David Chuter, who describes himself as a "harmless and rather obscure
bureaucrat," said he wrote the winning sentence in what he called "a moment
of total insanity."

He was the first non-American to win the top (dis)honor in the Bulwer-Lytton
Fiction Contest. The contest is named after Edward George Bulwer-Lytton, the
Victorian novelist famous for the opening sentence "It was a dark and stormy
night" from his 1830 novel "Paul Clifford."

Competition organizer Scott Rice of California's San Jose State University
said Chuter, 47, greased the competition with the following prose:

"Through the gathering gloom of a late-October afternoon, along the greasy,
cracking paving-stones slick from the sputum of the sky, Stanley Ruddlethorp
wearily trudged up the hill from the cemetery where his wife, sister,
brother, and three children were all buried, and forced open the door of his
decaying house, blissfully unaware of the catastrophe that was soon to devastate his
life."

Victory is a double-edged sword

Chuter said he had mixed feelings about winning. "The first thought I had
was 'Oh, good!' The second thought I had was 'Oh, no!'"

Chuter, who has a doctorate in English literature, said he would now be
deemed totally unreliable.

Chuter said he was inspired by stories from England's North Country, a
fading industrial region, and John Steinbeck's "The Grapes of Wrath."

"The interesting thing about parody is how far you can take it before you
fall off the edge," he said in a telephone interview from London. "You begin
with a certain theme like gloom and doom and death and things and see how long
you can continue."

Bad writing has planetwide appeal.

The idea for the bad writing contest emerged in 1983, Rice said. "It
started out as kind of a lark," he said in a telephone interview.

"Universities are always having literary contests that generate a lot of
bad writing, so we decided to sponsor one of our own."
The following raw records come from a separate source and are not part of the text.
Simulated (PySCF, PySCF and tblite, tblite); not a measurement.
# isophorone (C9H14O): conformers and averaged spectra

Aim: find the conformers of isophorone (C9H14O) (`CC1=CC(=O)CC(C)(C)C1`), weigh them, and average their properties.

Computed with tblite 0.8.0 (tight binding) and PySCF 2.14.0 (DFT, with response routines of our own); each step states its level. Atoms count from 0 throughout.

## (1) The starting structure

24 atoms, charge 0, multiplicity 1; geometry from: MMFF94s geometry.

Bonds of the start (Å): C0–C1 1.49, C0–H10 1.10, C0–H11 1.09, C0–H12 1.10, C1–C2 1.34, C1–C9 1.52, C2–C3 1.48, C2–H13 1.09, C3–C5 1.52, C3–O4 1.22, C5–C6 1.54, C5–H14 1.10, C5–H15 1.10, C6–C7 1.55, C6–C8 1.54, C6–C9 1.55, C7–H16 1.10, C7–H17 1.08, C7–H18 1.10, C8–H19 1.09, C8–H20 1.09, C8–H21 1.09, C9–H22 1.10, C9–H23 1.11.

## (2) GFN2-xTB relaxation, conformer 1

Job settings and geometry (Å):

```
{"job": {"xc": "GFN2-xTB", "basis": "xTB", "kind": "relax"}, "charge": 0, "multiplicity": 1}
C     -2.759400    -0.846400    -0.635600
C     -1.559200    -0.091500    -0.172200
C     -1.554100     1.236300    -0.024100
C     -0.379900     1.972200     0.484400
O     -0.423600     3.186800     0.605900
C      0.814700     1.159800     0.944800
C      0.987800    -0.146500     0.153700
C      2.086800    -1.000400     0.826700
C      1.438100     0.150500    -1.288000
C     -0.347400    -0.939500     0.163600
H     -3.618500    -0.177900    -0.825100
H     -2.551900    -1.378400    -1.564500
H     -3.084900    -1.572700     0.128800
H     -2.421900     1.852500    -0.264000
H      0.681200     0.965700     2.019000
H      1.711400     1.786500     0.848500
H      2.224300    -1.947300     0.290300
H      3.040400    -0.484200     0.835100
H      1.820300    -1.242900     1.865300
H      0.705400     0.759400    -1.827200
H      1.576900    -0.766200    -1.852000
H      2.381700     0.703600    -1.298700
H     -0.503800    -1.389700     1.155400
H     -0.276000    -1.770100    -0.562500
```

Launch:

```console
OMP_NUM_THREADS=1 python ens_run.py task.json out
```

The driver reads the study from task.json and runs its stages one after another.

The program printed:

Thousands now enter the contest, with entries from as far away as Saudi
Arabia and Singapore. Rice whittles down the most promising entries and
then presents the best of the worst to a "panel of undistinguished judges"
made up of colleagues at the university.

'Best bad writing is by good people'

Crafting a winning "bad" sentence is not as easy as it might seem. It's not
just your average Joe who can come up with something truly bad, Rice said.

"We do get generally bad writers, but the best (bad) writing is by good
people," Rice said.

Other efforts commended by the judges included:

"Her breasts were like ripe strawberries, but much bigger, a completely
different color, not as bumpy, and without the little green things on top."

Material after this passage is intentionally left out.